The book is filled with ruminations such as these: “It was also possible that I was subjecting myself unduly to pondering and procrastinating because I tended to see each and every subject from different angles and varying viewpoints . . .” and with the memos Talese writes to berate himself: “Why in the hell do I remain involved in matters of such dubious interest?” And, “Why am I not writing this book faster? Do I have ‘Writer’s Block’?”

There are moments of classic Talesean writing, filled with the kind of detail and understated observations, reminiscent of the short fiction of John O’Hara and Irwin Shaw, which he emulated in his early years. (“He was a slender gentleman of about five-eight, with close-cropped, kinky hair and an angular face with deep-set eyes and a mustache, and while not foppish, he dressed in a way that suggested he was comfortable in front of mirrors.”) Descriptions of his parents and segments of the restaurant and Bobbitt sagas reward, but there is also florid prose that suggests a writer who has, at least temporarily, lost his way. (He describes New York Times copy editors of the 1950s as “desk-bound deprecators and grammatists, these humorless scriveners and censors of our work.”)

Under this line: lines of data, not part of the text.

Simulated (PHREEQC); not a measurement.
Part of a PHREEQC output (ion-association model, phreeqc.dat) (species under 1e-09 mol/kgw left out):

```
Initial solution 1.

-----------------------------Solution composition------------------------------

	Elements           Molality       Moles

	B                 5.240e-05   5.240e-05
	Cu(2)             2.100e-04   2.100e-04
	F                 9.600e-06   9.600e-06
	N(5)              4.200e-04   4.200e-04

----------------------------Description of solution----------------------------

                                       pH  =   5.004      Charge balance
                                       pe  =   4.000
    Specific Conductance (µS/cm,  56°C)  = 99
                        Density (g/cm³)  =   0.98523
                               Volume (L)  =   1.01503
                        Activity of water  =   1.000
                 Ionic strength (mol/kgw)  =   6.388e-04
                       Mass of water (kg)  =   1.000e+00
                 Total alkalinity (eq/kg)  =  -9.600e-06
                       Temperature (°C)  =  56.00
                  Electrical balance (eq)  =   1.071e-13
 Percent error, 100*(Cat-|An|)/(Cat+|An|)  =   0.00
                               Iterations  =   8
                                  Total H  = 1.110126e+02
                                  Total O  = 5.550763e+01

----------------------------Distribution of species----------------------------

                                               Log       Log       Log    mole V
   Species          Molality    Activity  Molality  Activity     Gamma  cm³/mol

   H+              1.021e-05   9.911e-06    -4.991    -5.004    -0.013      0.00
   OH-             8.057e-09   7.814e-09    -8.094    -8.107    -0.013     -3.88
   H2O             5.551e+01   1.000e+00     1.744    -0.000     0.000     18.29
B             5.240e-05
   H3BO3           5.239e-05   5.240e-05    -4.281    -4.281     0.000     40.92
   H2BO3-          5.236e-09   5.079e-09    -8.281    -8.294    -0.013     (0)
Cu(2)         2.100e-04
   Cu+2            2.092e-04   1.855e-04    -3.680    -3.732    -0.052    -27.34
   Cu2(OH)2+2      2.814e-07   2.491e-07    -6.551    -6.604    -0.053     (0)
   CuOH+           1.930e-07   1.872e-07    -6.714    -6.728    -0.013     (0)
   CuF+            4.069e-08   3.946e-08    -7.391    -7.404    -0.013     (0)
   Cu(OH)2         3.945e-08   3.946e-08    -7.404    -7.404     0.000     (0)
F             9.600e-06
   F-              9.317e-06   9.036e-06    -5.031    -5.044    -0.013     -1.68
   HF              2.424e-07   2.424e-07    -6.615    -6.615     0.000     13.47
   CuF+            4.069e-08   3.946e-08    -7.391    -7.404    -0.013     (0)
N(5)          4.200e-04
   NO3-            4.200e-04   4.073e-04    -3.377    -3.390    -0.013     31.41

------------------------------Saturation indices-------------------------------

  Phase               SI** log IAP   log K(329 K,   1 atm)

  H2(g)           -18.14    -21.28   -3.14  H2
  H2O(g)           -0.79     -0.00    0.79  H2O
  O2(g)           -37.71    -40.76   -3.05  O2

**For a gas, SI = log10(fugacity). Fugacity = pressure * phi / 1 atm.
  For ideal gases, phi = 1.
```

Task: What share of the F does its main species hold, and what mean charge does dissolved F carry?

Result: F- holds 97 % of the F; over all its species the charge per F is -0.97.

And there’s precious little, over 400-plus pages, about Talese’s life, and even less about his wife, the much-admired book editor Nan Talese. He even resorts to a long excerpt from a Vanity Fair profile to describe their relationship rather than tell readers himself, although no one can say he didn’t warn us. Early in the book, he writes: “I had never given much thought to who I was. I had always defined myself through my work, which was always about other people.”

A Writer’s Life begins and ends with the story of Talese’s quixotic pursuit of yet another uncompleted book. One day, in 1999, he was avoiding work by watching the 1999 Women’s World Cup championship on TV. (He has no interest in soccer, but writes: “During my forty-year career as a researching writer, I have invested heavily in the wasting of time.”) He became obsessed with Liu Ying, a young player on China’s national team whose missed penalty kick gave the championship to the United States.

The book, in Talese’s eyes, would be a modern portrait of China and its always strained relationship with the United States, told through the psyche of a loser grappling with failure in her repressive and unforgiving home country. The only catch is that after reading 50 books on China and spending months living there, struggling to do his reporting in a foreign culture, he discovers that Liu Ying is not a forthcoming subject and, in any event, wasn’t pilloried when she returned.

Grappling with failure has, for decades, been one of several recurring themes in Talese’s writing and, it must be said, a theme in his life, judging by this book.